Everyone knows the name Al Capone. He’s arguably the most famous criminal in American history, and his life story is still studied to this day. But sometimes the rival criminals who fought against Capone and other famous gangsters get lost to history. Which is a shame because these mostly unknown men led fascinating lives in their own right, and they deserve to be explored. One such man was George ‘Bugs’ Moran.

With a name like George Moran, you would think the man they called ‘Bugs’ was an Irishman, but he actually adopted the name later in life. Moran was born Adelard Cunin to French immigrant parents in St. Paul, Minnesota in 1893. Although he attended a private high school, Moran fell in with a local St. Paul gang and started committing petty crimes at a young age. Before he turned 21, Moran had several convictions under his belt. He eventually made his way to Chicago, where he would make his name as a high-profile bootlegger and gangster.

Photo Credit: Alchetron

When Prohibition became law in 1920, Chicago, like other large American cities, became a battleground. Rival bootleggers fought a bloody turf war that claimed victims in every corner of the city. Bugs Moran joined up with the North Side Gang, the biggest Irish-American criminal organization in Chicago at the time. The North Side Gang was led by Dean O’Banion, and Moran and a fellow gangster named Hymie Weiss became two of his most trusted men.

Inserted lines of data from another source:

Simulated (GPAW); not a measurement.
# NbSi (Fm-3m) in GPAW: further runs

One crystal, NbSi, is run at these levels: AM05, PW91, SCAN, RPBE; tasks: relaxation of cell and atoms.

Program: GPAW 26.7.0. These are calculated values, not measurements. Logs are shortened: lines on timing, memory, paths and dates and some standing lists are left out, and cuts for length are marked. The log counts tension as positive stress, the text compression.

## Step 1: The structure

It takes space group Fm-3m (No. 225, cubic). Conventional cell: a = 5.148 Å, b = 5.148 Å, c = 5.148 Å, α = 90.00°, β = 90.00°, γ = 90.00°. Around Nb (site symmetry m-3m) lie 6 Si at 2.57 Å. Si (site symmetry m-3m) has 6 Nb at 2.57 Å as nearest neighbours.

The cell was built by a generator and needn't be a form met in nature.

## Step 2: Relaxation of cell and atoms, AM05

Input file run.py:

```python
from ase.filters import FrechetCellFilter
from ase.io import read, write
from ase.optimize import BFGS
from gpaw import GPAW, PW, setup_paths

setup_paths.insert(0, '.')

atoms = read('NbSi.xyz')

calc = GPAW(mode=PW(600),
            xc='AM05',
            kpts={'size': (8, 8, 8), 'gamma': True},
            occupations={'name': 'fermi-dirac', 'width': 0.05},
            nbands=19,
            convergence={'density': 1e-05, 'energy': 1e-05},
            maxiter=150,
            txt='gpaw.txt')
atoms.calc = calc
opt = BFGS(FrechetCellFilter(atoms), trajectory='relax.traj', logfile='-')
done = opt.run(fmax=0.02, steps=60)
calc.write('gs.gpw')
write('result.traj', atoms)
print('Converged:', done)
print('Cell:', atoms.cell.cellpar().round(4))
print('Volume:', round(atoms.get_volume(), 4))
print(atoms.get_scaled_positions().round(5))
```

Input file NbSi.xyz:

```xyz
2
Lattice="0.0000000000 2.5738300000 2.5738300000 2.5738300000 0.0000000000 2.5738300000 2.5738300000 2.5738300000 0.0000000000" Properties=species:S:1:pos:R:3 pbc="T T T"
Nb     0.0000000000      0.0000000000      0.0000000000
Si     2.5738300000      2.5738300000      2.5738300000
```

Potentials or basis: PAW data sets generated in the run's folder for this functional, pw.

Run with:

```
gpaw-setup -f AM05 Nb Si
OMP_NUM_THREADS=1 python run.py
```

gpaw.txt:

The North Side Gang was at war with a number of criminal factions during the 1920s, but one proved to be their toughest foe: Johnny Torrio’s gang, which reigned from Chicago’s South Side. Torrio’s main lieutenant was a young man from New York named Al Capone. For years the two groups fought bitterly to control the illegal booze trade in Chicago.

On November 10, 1924, Dean O’Banion was shot and killed by South Side gangsters in the flower shop he owned. Bugs Moran and Hymie Weiss were now in control of the North Siders, and they decided that their boss had to be avenged. On January 24, 1925, Johnny Torrio was shot several times in an assassination attempt by the North Side Gang. Torrio, though gravely wounded, somewhat miraculously survived. He was so spooked by the attack, however, that he decided to return to his native Italy. Before he left, he handed over his criminal empire to his protege, Al Capone.

A year later, on October 11, 1926, Hymie Weiss was killed in a shooting that left his body riddled with bullets. There were now only two bosses standing: Bugs Moran and Al Capone.